Middle East

Israel schedules October election

Vote lands on last legal date as Knesset term ends mid-July, Netanyahu runs again with polls pointing to fatigue

Images

Israel to hold elections on 27 October with Netanyahu set to run again Israel to hold elections on 27 October with Netanyahu set to run again euronews.com

Israel sets October election date, Netanyahu faces referendum-style campaign after Gaza and Iran wars, polls show appetite for change while coalition rushes bills before term ends

Israel will hold national elections on 27 October, the last date permitted under Israeli law, according to Euronews. The Knesset’s current term is set to end on 17 July, and the report says the legislature is expected to serve out its full term, avoiding the usual political drama of a dissolution law. Prime Minister Benjamin Netanyahu has said he will run again.

The calendar choice turns procedure into politics. By running the clock to the legal limit, the government keeps control of parliamentary time through mid-July, when committees, floor votes, and legislative scheduling still sit with the sitting majority. Euronews reports that Netanyahu’s coalition—described as one of the most right-wing in Israel’s history—has been racing to pass bills meant to strengthen its position heading into the vote. That kind of pre-election sprint is not unique to Israel, but it matters more in a system where coalition arithmetic can flip quickly and where small parties trade support for concrete policy.

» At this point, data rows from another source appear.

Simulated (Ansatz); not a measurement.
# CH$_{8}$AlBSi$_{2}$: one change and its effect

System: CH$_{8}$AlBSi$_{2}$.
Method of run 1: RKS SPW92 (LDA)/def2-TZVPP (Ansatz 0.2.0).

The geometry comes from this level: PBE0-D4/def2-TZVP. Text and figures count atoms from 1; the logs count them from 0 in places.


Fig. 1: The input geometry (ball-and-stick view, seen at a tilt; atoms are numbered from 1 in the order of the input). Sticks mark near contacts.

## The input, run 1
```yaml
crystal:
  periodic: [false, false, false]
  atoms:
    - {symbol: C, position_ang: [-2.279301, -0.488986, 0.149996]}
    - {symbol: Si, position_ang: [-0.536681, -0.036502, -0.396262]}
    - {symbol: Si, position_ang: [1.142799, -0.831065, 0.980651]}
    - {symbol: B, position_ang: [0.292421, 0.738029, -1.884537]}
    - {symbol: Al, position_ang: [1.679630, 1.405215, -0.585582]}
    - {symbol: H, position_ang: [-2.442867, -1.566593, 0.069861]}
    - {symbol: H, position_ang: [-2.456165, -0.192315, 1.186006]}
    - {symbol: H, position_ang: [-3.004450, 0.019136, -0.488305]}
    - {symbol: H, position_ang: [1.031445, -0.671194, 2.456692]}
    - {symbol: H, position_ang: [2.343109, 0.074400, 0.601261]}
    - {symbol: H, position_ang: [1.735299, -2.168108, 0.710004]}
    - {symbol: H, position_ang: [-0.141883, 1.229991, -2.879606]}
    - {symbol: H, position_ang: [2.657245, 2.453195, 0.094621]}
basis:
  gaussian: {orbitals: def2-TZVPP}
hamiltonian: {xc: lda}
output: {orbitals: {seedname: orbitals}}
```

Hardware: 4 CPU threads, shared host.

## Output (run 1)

Euronews frames the election as a referendum on Netanyahu’s leadership since the Gaza war erupted in 2023, and it lists two overlapping sources of public anger: the security failures around the 7 October 2023 Hamas attacks and the political handling of the wars that followed. The same report notes that many Israelis were critical of the ceasefire that halted the war Israel and the US launched against Iran in late February 2026, viewing the Tehran–Washington deal as unfavorable to Israel. That grievance points to a recurring constraint for Israeli leaders: when Washington bargains directly with a regional adversary, Israel can influence the terms but cannot sign the paper.

Netanyahu has tried to reposition himself for the next phase. Euronews says he spoke in June about forming a “broad national government,” not one dependent on Arab parties, presenting national unity as the frame rather than left-right ideology. The report also says recent polls show a majority of Israelis want him out of office, and that former military chief Gadi Eisenkot has emerged as his main challenger. If that matchup holds, the campaign is likely to be fought on credibility in security management as much as on any single territorial or diplomatic plan.

The election date is fixed, but the governing window before 17 July is not. Israel’s next parliament will be chosen after a summer of lawmaking by a coalition that still controls the agenda—and after a campaign in which the country’s most durable political figure is again asking voters to judge his record in wartime.